In Pursuit of Innovation

When is a cyclist not a cyclist? Well, pretty much all of the time if truth be told. If there is one thing which successive British wins in the Tour de France has shown us it is that there is no such thing as a typical cyclist. There are sprint finish specialists and those who triumph on the mountain stages, time trial experts and those who have overall stamina and enough lasting power to end up in the yellow jersey. And there are the “domestiques,” the power horses of a team who never win glory but whose job is to provide the back up and support which their specialists need to take them to the winner’s podium.

Each team may have a different mix as they vie for one or other of the overall competitions but every rider in every team is there in pursuit of a common goal, a team victory. Sometimes injury or circumstance may force a team to go for stage victories or point’s victories rather than the ultimate prize but whatever the mix, the goal is for the team to perform better than every other unit in the race.

In fact when you break The Tour down to its essences, it bears remarkable similarities to businesses in pursuit of an exceptional culture of innovation. Sitting on a bike and pushing the pedals isn’t hard but to win the tour takes hard work. Building a culture of innovation isn’t hard, but changing an organisations culture does take hard work. And along the way both need leaders who are adept at “figuring out how to do something better than it has ever been done before”.

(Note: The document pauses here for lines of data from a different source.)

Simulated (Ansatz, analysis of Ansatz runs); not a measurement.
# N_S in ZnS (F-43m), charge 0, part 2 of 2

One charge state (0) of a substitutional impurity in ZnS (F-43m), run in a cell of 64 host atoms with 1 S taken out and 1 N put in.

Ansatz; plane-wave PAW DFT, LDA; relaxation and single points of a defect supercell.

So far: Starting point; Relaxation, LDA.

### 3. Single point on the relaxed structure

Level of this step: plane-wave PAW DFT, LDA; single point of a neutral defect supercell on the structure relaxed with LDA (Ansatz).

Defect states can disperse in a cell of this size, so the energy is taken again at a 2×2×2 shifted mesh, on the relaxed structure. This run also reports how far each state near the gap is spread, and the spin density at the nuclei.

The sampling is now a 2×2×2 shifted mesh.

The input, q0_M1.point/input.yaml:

At heart, both cyclists and leaders need to be able to answer the simple questions: “how much do you want to win and how much are you prepared to change to succeed.” I acknowledge the answer is not the same for everyone. The bigger an organisation gets the more complex it becomes and the more innovation averse its infrastructure becomes. The culture of creative thinking, agility and spur of the moment, entrepreneurial gut feeling decisions that drove the start-up business, become sidelined as safe decisions, streamlining, autonomy and sustainable delivery of KPIs creep in.

But scale is not a barrier if you have the willingness to change and it is that willingness in people to change everything in pursuit of something more that I think holds organisations back. You could call it innovation appetite! If the appetite is there and if the CEO and the leadership team are prepared to push forward then creativity and energy flows and it makes it far easier to tackle the challenge of embedding innovation into organisational culture.

And now we are back to cycling again. Just as the team leaders plan out each day’s racing, looking at the route ahead and mapping out the optimum way to gain advantage, so the business, which is moving towards innovation, needs to map out its pathway. I call this the sat-nav approach. A sat-nav system uses satellite and input data to safely deliver you along the best pathway from origin to destination. It may dynamically reroute you round obstacles and you may have to change course but the system will always get you back on track to the destination.

Similarly a business needs to work out where its culture is at the start (origin) and define the best pathway to success (destination). This will involve understanding and plotting out what innovation activity is needed to reach the goal of aligning innovation with corporate strategy. Planning, teamwork and clear communication all play their part and if the road is a little bumpy at times, by making innovation a real strategic priority, it won’t be hard to keep on track.